Attributes of trainProtection / Attribute von trainProtection
- medium: This specifies the medium used for communication between the train and linside equipment.
Dies gibt den Übertragungsweg für die Informationen von der Strecke zum Fahrzeug an.
Possible values are:
- mechanical "mechanisch", z.B. Fahrsperren der Berliner S-Bahn As a means to reduce the consequence of a Signal Passed At Danger and to ensure that a train sufficiently comes to rest within an overlap, trainstops are implemented as mechanical devices colocated next to an end of authority that will activate a trip cock arm on a train causing an emergency brake intervention [1].
- electric "elektrisch", z.B. Crocodile in Frankreich, Belgien und Luxemburg contains a pair of magnets, the first permanent, the second an electromagnet linked to the signal to provide an indication of the aspect. The ramp is placed between the rails so that a detector on the train can receive the indication data [2].
- inductive "induktiv", z.B. Indusi der Deutschen Reichsbahn, PZB der Deutschen Bahn A type of train protection system that utilizes permanent magnets installed in the track. One example is the German Indusi (germ. Induktive Signalsicherung) that works on the same way by using tuned circuits trackside and on board. That close coupling between both circuits takes place only at discrete points, so the information is spot transmitted. They provide for an attentiveness check at the signals which can show „Caution“, trainstop functions and more or less complex supervision functions, but without calculating a dynamic speed profile [3].
- magnetic "magnetisch", z.B. Integra-Signum der Schweizerischen Bundesbahn trackside magnets for automatic train protection [4].
- optical "optisch" fibre optic cables, which are already installed in cable troughs alongside railway tracks, to monitor railway infrastructure conditions. The sensing technique, known as distributed acoustic/vibration sensing (DAS/DVS), relies on the effect of Rayleigh scattering and transforms the optical fibre into an array of “virtual microphones” in the thousands. This sensing method has the ability to be used over long distances and thus provide information about the events taking place in the proximity of the monitored asset in real-time [5].

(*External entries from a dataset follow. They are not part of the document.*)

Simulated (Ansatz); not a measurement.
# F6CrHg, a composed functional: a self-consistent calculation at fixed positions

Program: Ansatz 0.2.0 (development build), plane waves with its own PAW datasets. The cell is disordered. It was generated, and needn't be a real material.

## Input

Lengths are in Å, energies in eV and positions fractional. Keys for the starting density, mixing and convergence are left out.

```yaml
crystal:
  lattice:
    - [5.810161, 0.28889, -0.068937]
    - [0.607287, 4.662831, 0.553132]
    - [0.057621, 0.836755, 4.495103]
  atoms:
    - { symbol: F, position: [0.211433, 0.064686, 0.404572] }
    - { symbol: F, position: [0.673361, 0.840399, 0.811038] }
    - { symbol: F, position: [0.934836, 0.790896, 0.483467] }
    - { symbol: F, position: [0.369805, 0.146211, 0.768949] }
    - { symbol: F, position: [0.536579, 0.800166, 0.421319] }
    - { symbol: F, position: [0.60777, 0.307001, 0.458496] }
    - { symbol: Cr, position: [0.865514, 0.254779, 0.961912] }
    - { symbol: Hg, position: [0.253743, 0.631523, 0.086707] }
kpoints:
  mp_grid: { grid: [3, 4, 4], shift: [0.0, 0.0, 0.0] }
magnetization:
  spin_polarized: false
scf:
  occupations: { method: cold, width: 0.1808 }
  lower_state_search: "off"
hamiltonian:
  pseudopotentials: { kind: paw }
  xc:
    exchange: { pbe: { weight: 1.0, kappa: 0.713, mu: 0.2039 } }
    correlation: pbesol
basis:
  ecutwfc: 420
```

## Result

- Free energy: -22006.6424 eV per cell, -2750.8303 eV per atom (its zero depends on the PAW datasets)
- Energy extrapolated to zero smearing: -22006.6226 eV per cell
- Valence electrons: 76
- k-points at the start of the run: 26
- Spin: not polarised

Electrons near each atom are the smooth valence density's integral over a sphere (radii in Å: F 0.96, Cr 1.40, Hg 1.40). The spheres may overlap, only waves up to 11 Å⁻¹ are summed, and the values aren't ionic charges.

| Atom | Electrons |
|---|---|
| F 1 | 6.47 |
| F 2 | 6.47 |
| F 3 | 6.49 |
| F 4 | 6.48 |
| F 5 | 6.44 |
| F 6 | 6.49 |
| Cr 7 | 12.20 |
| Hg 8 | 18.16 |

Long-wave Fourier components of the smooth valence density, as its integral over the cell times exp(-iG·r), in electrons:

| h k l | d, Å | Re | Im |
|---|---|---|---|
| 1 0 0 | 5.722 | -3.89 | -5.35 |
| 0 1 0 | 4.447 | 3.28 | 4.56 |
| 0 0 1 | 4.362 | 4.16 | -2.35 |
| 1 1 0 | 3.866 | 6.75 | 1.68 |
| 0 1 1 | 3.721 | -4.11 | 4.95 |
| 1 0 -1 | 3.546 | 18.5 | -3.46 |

- radio "Funk", z.B. Funk-Fahr-Betrieb uses GSM digital radio with continuous connectivity [6]. In radio operation, the route and trains are secured and the elements of the route are controlled by radio. The special feature is that the route elements are controlled from the vehicle instead of from the operations center. [7].
- rail "Schiene", z.B. Abgriff der in die Fahrschienen aufmodulierten Information, Führerstandssignalisierung der ehemaligen SZD-Bahnen It is Continuous Automatic Train Signalling (АЛСН - автоматическая локомотивная сигнализация непрерывного действия) used widely on the main lines of the ex-Soviet states. It uses modulated pulses inducted into rails similar to the Italian RS4 Codici and American Pulse Code Cab Signaling. On high-speed lines the variant ALS-EN (АЛС-ЕН) is used which takes advantage of a double phase difference modulation carrier frequency. Use of several distinct pulse train patterns of alternating current flowing through a track circuit to convey an aspect of the next signal. The circuit comprises the feedpoint at the next signal, one running rail, first locomotive axle, another running rail and back to the signal feedpoint. The resulting electromagnetic field is picked up by receiver coils located just front of the first axle of the locomotive. The signal is then amplified, filtered and evaluated [6].
- cable "Kabel" With the line control continuous monitoring of the speed is possible. The vehicle data is transmitted from the vehicle device to the Linienzugbeeinflussung headquarters, where the target speed is determined, which in turn is then transmitted to the on-board unit via the line cable installed in the track. The vehicle is addressed via its position. The on-board device determines the driving data (e.g. actual, target, target speed, target distance), which is displayed in the driver's cab [7].
- none It is used if there is no train protection.
- monitoring: This specifies the way the train supervision works.
Dies gibt die Art und Weise der Informationsübertragung von der Strecke zum Fahrzeug an.
Possible values are:
- intermittent "punktförmig", z.B. PZB der Deutschen Bahn the data is transmitted to the train at discrete points along the track. Data transmission points are provided at signals and sometimes at selected intermediate locations between signals [8]
- continuous "linenförmig", z.B. LZB oder CIR-ELKE der Deutschen Bahn transmit control data continuously from track to train. This enables the ATP system not only to protect but also to guide the train [8].
- none It is used if there is no train protection.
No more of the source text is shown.